To store the words in this assignment, you will be creating dictionary using a data structure called a prefix tree. This data structure allows for the quick lookup of whether or not a word is valid. It will also allow you to find all words with a specific prefix.
Rather than store each word individually, we instead store the words using a tree: see image.
The example above shows two how the words "aa" (abbreviation for administrative assistant) and axe are represented using a tree. Each node holds 26 pointers to other nodes; each of these nodes corresponds to a specific letter. Each node also holds a single boolean flag.

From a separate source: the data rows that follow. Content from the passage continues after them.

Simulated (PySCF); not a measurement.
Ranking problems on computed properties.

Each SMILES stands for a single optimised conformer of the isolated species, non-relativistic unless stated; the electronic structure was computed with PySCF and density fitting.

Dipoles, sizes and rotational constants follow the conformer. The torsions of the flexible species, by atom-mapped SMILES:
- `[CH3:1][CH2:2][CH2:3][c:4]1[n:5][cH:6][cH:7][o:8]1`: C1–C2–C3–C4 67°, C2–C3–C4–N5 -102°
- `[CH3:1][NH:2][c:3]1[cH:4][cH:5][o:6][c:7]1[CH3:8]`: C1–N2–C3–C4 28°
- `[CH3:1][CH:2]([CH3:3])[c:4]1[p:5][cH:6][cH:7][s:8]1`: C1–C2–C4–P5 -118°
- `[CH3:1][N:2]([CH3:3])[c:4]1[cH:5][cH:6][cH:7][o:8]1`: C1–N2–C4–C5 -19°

Essentially, each word is represented by a path down the tree. If the path ends with a "false", then the path does not represent a valid word. For example, the root node has a path from the first Node * pointer (i.e. the pointer representing 'a') to another Node. Notice that this first level node has a true flag. This indicates that a is a valid word. If we examine the pointer for the second level x position, we find that a path exists for ax to another node. When we examine this second level node, we find that the pointer for the a position is NULL. This indicates that aa is not a valid word or prefix. If we examine the pointer for the e position, we see that another node exists. When we look at this 3 rd level node, we find that the flag for this position is true; this make sense since axe is a valid word. Notice that the a Node pointer at the third level is NULL; this means that there is no word with a prefix of axea. Similarly, since the node for z at the third level is NULL, this means there is no word with the prefix axez.
A prefix is a valid path that may or may not be a valid word. For example, "a" and ax are valid prefixes since there are words starting with these letters. However, aaa is not a valid prefix; this is represented by a NULL at the end of the path. see image.
Your first job is to implement the Dictionary class. The following is the header file:
struct Node {
// Your data structure goes here.
};
class Dictionary
{
public:
Dictionary();
Dictionary(string file);
void addWord(string word);
bool isWord(string word);
bool isPrefix(string word);
void PrintWords(string prefix);
int wordCount();
private:
Node * root;
int numWords;
// Your private helper methods go here
};
There are two versions of the constructor. The first just establishes an empty node. The second constructor takes in a string file and reads the file line by line and uses the addWord method to add words to the dictionary.
addWord
This method adds a word to the tree. This is accomplished by reading the word character by character and creating a path for the word if it doesn't exist. Below is the pseudocode for this method:
currNode = root;
for (each character c of the word) {
if (the branch for character c is NULL) {
set the branch of character c = new Node.
set flag of this new Node to false
}
currNode = the pointer index of character c
}
Set the flag at the currNode to true
isPrefix
This method returns true if a path down the branches exists for a word. This method will have an implementation very similar to the addWord method. It should return false if it runs into a NULL. If it manages to get through the entire loop without hitting a NULL, it should return true.
isWord
This method is very similar to the addWord and isPrefix method. If you have already implemented the isPrefix method, then it should be fairly trivial to implement isWord. The main difference is you should return the flag found at the end of the path. see image.
Be sure to test using the small dictionary before using the bigger dictionary. Here are some random hints that you may find useful.
It will be useful to be able to index each character:
0 1 2 3 4 5 6 ... 25
a b c d e f g ... z
We can take advantage of the fact that characters can easily be cast into integers and use the following to figure out the index of a particular letter. For example, the following could be used to figure out the index of the character e:
(int)'e' - (int)'a'
The above would evaluate to the integer 4.